AUGUSTA — Lawmakers seeking to minimize state cuts to funding for local municipalities said they are looking at various tax credits and incentives as a potential source of revenue.

State Rep. Thom Watson, D-Bath, the chairman of the Taxation Committee, said certain business tax breaks may not be providing the level of economic development that they were intended to during a meeting of members of the Appropriations Committee last Friday .

Watson said his committee would like to mitigate the cuts to municipal revenue sharing that have been proposed by Gov. John Baldacci because they fear it will result in increased property taxes.

“When the cuts we make just merely shift the burden to a different tax system, that bothers us,” he said. “It’s disingenuous to say we’re doing a great job here, we’re saving all this money, when in fact all it means is that I’m going to see my property taxes go up.”

Watson said the Taxation Committee is scheduled to hold a public hearing at 10 a.m. Wednesday to discuss changes to economic development tax credits, imposing service charges on certain tax-exempt entities and reviewing mandates imposed on municipalities.
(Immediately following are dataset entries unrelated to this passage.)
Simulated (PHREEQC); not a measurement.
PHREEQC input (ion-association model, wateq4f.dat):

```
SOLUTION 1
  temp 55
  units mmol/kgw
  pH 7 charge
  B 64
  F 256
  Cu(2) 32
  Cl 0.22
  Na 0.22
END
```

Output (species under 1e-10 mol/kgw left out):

“If we convince ourselves these programs are working, we’ll leave them in place. If we think that due to lack of transparency or lack of accountability, lack of attention, frankly, they are being funded, but not producing the kind of economic development and growth that they were intended to, then it may be opportune to take that money and spend it elsewhere in this tight budget,” he said. “There are a number of what’s called business tax expenditures, which are breaks primarily for businesses, often for nonprofits. They’ve been on the books for years; they are very expensive.”

State Rep. Sawin Millett of Waterford, the senior Republican on the Appropriations Committee, said he shares concerns about the $27 million in proposed municipal revenue sharing cuts.

“They are looking at four or five different alternatives, including attempting to remove the tax-exempt status from nonprofits that engage in gambling, doing some expansion in the area of allowing tax-exempt properties to be subject to local taxation, and those ideas are good,” he said. “We share the concern that municipalities need more tools to absorb any cuts that we impose on them from Augusta, and that we try to give them as much budget flexibility, both in the long-term planning sense and in the timing sense, of some of the cuts that are being passed down.”

The effectiveness of tax cuts aimed at economic development has been notoriously hard to quantify, said State Rep. Peggy Rotundo, D-Lewiston, also a member of the Appropriations Committee.

“It was probably five years ago when I initially put something in the budget to require that we start looking at the whole issue,” she said. “Then (the Office of Program Evaluation & Government Accountability) did a study, and then an independent consultant did a study. Now here we are with money being spent on these studies, and we still don’t have a clear sense on the effectiveness of these programs.”

Watson said he was optimistic his committee would find some savings that would help soften cuts to municipalities, but he wasn’t sure how bipartisan the solution would ultimately be.

“When the rubber meets the road and actual programs are posed for reductions, that’s when we’ll find out where we are,” he said. “So far, we’ve had a very bipartisan approach to the discussions; everything has been on the table. We’re good at discussing things that way, but when it comes to actually voting that’s when party tends to take hold.”